Buy This: Uchi Cookbook, from Austin’s hit, hip sushi restaurant
Tyson Cole knows a thing or two about cooking.
The chef of Austin’s hit sushi restaurants Uchi and the new Uchiko has released a stunning cookbook that you’re going to want. Cole’s advice is practical (“if you go to a sushi bar and everything is presliced, it’s not a good sushi bar…it means it’s cheap. It means the restaurant is cutting corners). It’s insightful (“it’s amazing how many people come in and order the unhealthiest things on the menu.” “Fried things aren’t sushi,” though Uchi offers some fried foods “because it’s what Americans want”). And it’s inventive (Uchi’s tuna topped with a drizzle of pumpkin seed oil, a knob of goat cheese, and sliced Fuji apples is magical).
Ever thought of polenta custard with corn sorbet, corn milk and corn bread tuile? Tyson Cole has (and the recipe is on page 241).

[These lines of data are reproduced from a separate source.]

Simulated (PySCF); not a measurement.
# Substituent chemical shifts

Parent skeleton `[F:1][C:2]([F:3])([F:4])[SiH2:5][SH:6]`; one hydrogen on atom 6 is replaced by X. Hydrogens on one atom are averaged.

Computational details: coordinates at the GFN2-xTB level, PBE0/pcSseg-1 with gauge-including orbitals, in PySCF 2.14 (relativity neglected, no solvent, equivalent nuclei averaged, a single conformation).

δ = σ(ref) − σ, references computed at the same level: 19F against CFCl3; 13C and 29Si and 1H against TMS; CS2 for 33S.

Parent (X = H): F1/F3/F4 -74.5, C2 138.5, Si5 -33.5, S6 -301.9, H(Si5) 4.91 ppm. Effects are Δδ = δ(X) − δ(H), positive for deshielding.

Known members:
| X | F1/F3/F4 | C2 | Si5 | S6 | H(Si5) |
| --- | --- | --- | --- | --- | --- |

Do you order all your sushi at once? Don’t. “It makes you look like an asshole,” writes Cole (page 140). And don’t ask for things that aren’t on the menu. “People seem to think every restaurant has the same sushi. You don’t see Big Macs at Burger King…if we don’t have a rainbow roll, don’t ask for it.” (Page 140 again.)
Stunning photography. Crisp, clear, compelling writing.
This is a book you will enjoy cooking from, reading, admiring, and savoring.
Uchi, the Cookbook, By Tyson Cole and Jessica Dupuy, $39.95, UT Press.